Sunday, October 18, 2009

Recap: Game 6, Sabres vs. Thrashers

Recap (courtesy

The sky is falling!  This team sucks!  Fire Lindy!  Fire Darcy!  Trade Roy!  Wait, what's that you say?  Last team in the NHL to lose a game in regulation?  Oh.  Alright then.  While it sucks that we've now lost six in a row to Atlanta dating back to 2007-08, we were bound to lose one eventually, and Atlanta happens to be off to its best start in franchise history.

I didn't think the Sabres played that poor of a game tonight from start to finish, but they did get off to an awful start that left them in a 2-0 hole and they never recovered from it.  Both Buffalo goals pulled them within one, but both were also countered almost immediately, killing any momentum they might have created. Lindy was even forced to use his timeout in the first period at a point when the Sabres were being outshot 12-2.  A 5-on-3 Sabres powerplay that lasted a full two minutes ended with just a single scoring chance and further deflated the team.  Our old friend Max Afinogenov scored the backbreaker, turning Tyler Myers inside out on a rush and going top shelf on Lalime.  Myers, who had his first bad game as a pro, later admitted he got caught staring at the puck on the play.
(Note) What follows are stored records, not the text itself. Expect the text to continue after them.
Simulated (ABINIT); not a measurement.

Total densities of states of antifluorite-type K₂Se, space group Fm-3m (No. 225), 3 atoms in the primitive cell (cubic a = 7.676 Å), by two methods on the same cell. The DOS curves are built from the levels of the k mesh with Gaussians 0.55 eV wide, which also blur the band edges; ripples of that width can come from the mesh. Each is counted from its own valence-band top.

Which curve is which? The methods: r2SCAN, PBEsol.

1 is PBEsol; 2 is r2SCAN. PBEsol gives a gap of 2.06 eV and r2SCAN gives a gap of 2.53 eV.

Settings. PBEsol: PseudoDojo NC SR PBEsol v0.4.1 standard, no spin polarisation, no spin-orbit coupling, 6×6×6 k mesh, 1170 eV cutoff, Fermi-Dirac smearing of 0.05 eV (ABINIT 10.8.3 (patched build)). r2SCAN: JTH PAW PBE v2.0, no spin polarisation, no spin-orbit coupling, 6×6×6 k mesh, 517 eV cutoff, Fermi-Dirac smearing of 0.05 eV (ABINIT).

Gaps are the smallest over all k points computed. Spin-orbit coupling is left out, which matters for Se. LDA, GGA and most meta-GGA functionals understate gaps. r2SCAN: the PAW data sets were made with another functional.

A special dishonorable mention goes out to Derek Roy tonight, who managed to go a full eight seconds after MacArthur's goal before deciding to hook a Thrasher around the hands so he could go sit in a box all by his lonesome.  Then he whined like an idiot at the ref about it.  Derek, that call has been made consistently since the lockout.  You get a stick on a guy's hands, and they're going to call you.  Every time.  49 seconds later, Lalime failed to steer a rebound into the corner, Atlanta went up 3-1, and the momentum train rumbled right out of the station.

Bullet point time:
  • Johan Hedberg completely owns us - his lifetime record against Buffalo is now 11-2-1.  I remember he was impenetrable when he was starting for the Penguins in the early part of this decade. 
  • Tim Kennedy is such a beast in the corner, and drives so well from the corner to the net.  It's only a matter of time before he gets rewarded for doing so.
  • Lalime was not awful, but probably would like those last two goals back.  I didn't think he had much of a chance on Kovalchuk's first goal, but he disagreed, so I bet he wants that one back too.  Not a great way to start the season.
  • Steve Montador, for all his supposed grit and toughness, is taking too many bad penalties at inopportune times.
  • Does anyone actually know what the lines are right now?  Lindy's changing them every five minutes again. At least the defense pairs are staying the same.
  • Welcome back, Adam Mair!  Nice to see you out there again.
  • There was a kid in the next section over who had a sign: "Max Afinogenov: All Rushin', No Finish".   Russian, Finnish, get it?   Hyuk hyuk.  Well, it amused me anyway.
  • And finally, a truly bizarre incident as we left: I'm not quite sure what was going on, but there was a small crowd in our parking lot and one kid was bent over the hood of a car as the police were holding him down, trying to cuff him.  This brainiac decided it would be a good idea to take off running from the cops in a gated parking lot.  Wow.  Not sure what his original crime was - I suspect the charge will be public intoxication, because there was vomit on the ground - but his problems were just made worse a hundred fold by that stroke of genius.
Next game:  Wed., 10/21 vs. Panthers.  Florida has gotten off to an atrocious start, going 2-4 to begin the season.  Let's kick 'em while they're down.